Book of the Week: Exile on main street, Pātea

Pātea, "within sight of Taranaki Maunga, where invasions and exiles still darken memory"

All the way through a novel set in Taranaki, reviewer David Hill kept exclaiming “Wow!”  

Pātea in South Taranaki. Just under 100 km from New Plymouth; just over 60 km from Wanganui. Gallant things feature in this little (about 1200 persons) town: the spacious, stylish Aotea Upangunui / Museum of South Taranaki; a great cafe with a positively Edwardian washroom; an adjacent art gallery; the fabled Pātea Māori Club; Kim Jarrett's Garden of Tutunui whale-rib sculpture, on the corner where SH3 sidesteps towards Waverley.

And a separate paragraph for the 90-year-old, wondrously improbable concrete and plaster replica of the Aotea Canoe, perched 3m above the footpath, with its ten occupants staring stiffly towards the South Island. It used to be a laddish Saturday night prank to climb up and turn some of the figures round so they were facing Mt Taranaki instead. They made their own fun in those days.

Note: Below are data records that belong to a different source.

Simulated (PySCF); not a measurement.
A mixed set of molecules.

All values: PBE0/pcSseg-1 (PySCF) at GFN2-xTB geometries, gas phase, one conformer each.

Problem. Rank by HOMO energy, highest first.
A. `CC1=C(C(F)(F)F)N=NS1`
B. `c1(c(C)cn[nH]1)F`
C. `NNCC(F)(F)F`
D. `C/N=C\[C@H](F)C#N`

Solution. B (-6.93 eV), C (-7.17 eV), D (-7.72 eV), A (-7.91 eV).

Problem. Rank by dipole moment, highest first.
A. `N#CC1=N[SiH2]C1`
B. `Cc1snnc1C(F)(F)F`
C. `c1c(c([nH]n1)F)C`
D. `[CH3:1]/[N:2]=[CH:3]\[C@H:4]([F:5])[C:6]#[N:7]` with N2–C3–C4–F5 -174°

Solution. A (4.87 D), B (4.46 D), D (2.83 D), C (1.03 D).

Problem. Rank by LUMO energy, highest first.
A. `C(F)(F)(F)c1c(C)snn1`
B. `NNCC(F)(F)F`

I'm banging on about these positives because Pātea faces lots of negatives. The huge freezing works shut down with brutal abruptness four decades back. Its UK owners pretty much walked away, leaving an asbestos-poisoned hulk and half the town's wage-earners out of a job.

The usual economic and social issues followed. Shops closed in multiples; the main street is still largely a succession of empty windows. Families packed up and went; the excellent high school's and primary school's rolls dwindled till they had to combine as an area school, where kids rattle around among closed-up classrooms. Homes in side streets grew shabby or derelict; lawns and hedges and footpaths became rank and ragged. No-frills, no-bullshit Pātea  is a place to sober the soul.

Airana Ngarewa grew up there (has the Significant Writer From Hard-Struggle Background trope reached cliché status by now?), and his rather terrific first novel The Bone Tree is set within sight of Taranaki Maunga, where invasions and exiles still darken memory, farms are battlegrounds with the environment, and time, weather, land all lift into myth.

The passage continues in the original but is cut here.